I find myself using quotes from former General Electric chairman, Jack Welch, more often than one might expect, but he definitely has a way of cutting to the point. I see he now is involved with the Jack Welch Management Institute, which is part of Chancellor University and is offering an MBA. I find that especially curious. The increasing enrollment at for-profit institutions forces us to pay attention, but I find the idea of delivering an MBA that is tied to a person’s “star power,” uncomfortable.
Nevertheless, I came across a quote the other day that resonated for me: “I’ve always believed that when the rate of change inside an institution becomes slower than the rate of change outside, the end is in sight.” I thought about this in the context of disruptive change and my concern that many higher education leaders do not fully understand the implications of being in such an environment. The Jack Welch quote may capture an important aspect of why it is that established institutions tend to lose out, in the face of disruptive change.
One hears nearly trite statements, such as “the only constant is change,” which seem to miss just how profound disruptive change may be. We expect what one might call evolutionary or incremental change, brought about as we improve teaching technology, say, or serve more adult learners. But if the emerging business models create true disruption, in the way they combine the use of technology, focus services and marketing, and approach pricing, then the rate of change will be far beyond the ability of most traditional institutions to adapt.

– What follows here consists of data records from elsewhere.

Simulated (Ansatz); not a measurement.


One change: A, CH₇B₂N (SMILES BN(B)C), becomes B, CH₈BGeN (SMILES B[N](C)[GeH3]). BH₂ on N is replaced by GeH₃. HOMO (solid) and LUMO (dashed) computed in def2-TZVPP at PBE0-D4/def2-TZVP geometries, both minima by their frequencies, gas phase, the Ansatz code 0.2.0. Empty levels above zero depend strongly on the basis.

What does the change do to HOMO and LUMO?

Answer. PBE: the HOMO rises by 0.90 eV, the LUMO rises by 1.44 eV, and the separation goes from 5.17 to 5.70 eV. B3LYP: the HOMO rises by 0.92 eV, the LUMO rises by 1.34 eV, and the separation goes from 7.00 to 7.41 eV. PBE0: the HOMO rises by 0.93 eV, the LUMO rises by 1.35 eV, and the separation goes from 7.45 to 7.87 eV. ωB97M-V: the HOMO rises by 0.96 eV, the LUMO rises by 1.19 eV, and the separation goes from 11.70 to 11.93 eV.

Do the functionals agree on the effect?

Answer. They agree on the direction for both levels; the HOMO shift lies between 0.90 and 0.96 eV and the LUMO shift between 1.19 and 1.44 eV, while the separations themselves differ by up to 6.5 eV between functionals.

I doubt that anyone will argue with an assertion that the rate of change inside most traditional universities is slower than that occurring in the for-profit sector, in community colleges, or in a small number of entrepreneurial universities. I hear university folks talking about how much faster they are moving than they used to move, but they still are far slower than truly entrepreneurial institutions.
If that is so, then I’d take it as further evidence that the “end” is in sight for many institutions. In some cases, it will literally be the end: They will cease to exist, at least in their current form. For others, it may be a matter of dramatic restructuring, almost unrecognizable changes in governance and decision making, or mergers with other institutions.
Surely, Welch is right. If you can’t run as fast as or faster than your competition, how can you not lose? I suppose you can argue that there still will be those who want what more traditional institutions offer, but as accepted quality and lower cost grab more and more of the enrollment, the number of traditional institutions will decline. I do wonder exactly how public funding of state institutions and the hurdle-erecting behavior of government and accrediting agencies might slow or distort the future I see coming, but the ultimate outcome would seem to be determined, regardless.
One of the observations from Clayton Christensen, regarding disruptive technology, is that some large institutions will try to cope by creating independent entities and empowering them to do what it takes to succeed in the new environment. The principle is that the “big dog” can continue doing what it has always done successfully, while being a player in the new environment and more or less hedging its bets.
Unfortunately, as the new entity pushes the boundaries, it makes the larger organization nervous, and there is a tendency to begin putting controls in place to “rein them in.” Someone wants to reduce costs in the new entity and requires them to follow the same procedures as everyone else. HR begins to insist on hiring processes that are inconsistent with a fast-moving entrepreneurial effort. Central administration approvals are required that slow things down with typical political compromise, and the important knowledge of the new unit’s leadership loses impact, in favor of more traditional thinking.
I’ve seen a lot of exactly that sort of thing happen in universities that set out to pursue online education. Even if they manage to get things launched, institutional leaders will find that the success of new programs is threatening, and instead of protecting their independence, committees are created and compromises are made. The practices of the larger institution tend to triumph over real entrepreneurship, and the leadership fails to reinvest adequately in the upstart organization. Not smart, maybe, but understandable in organizations led by human beings.
Will some institutions of higher education get all this and not only survive, but thrive? I’d bet yes, but right now it is hard to identify which ones. I still think flagships and the best privates will be okay, because I don’t think they are in the same market as the rest of us. I’d predict that so-called “research universities” that, in fact, have modest research capacity will be hurt most severely, because they are “pretenders,” not able to compete with major institutions, but pursuing objectives that are expensive, yet inconsistent with generating the level of enrollment and revenue required to be healthy.
I think some of the most successful institutions will be strong regional universities that have visionary leadership and a solid understanding of themselves as teaching institutions. For sure, institutions that support growth at their branch campuses, especially in combination with a commitment to online education, will have an advantage.
The more I see and read, the more convinced I am that the tipping point is upon us. I hope I have opportunities to work with entrepreneurial leaders, who are willing to empower creative approaches that energize faculty and staff, while expanding access and opportunity. I am excited by the possibilities. It may become more difficult for most to experience four years of residential education, beginning at the age of 18, or whatever, but the real democratization of higher education will be all the greater for it!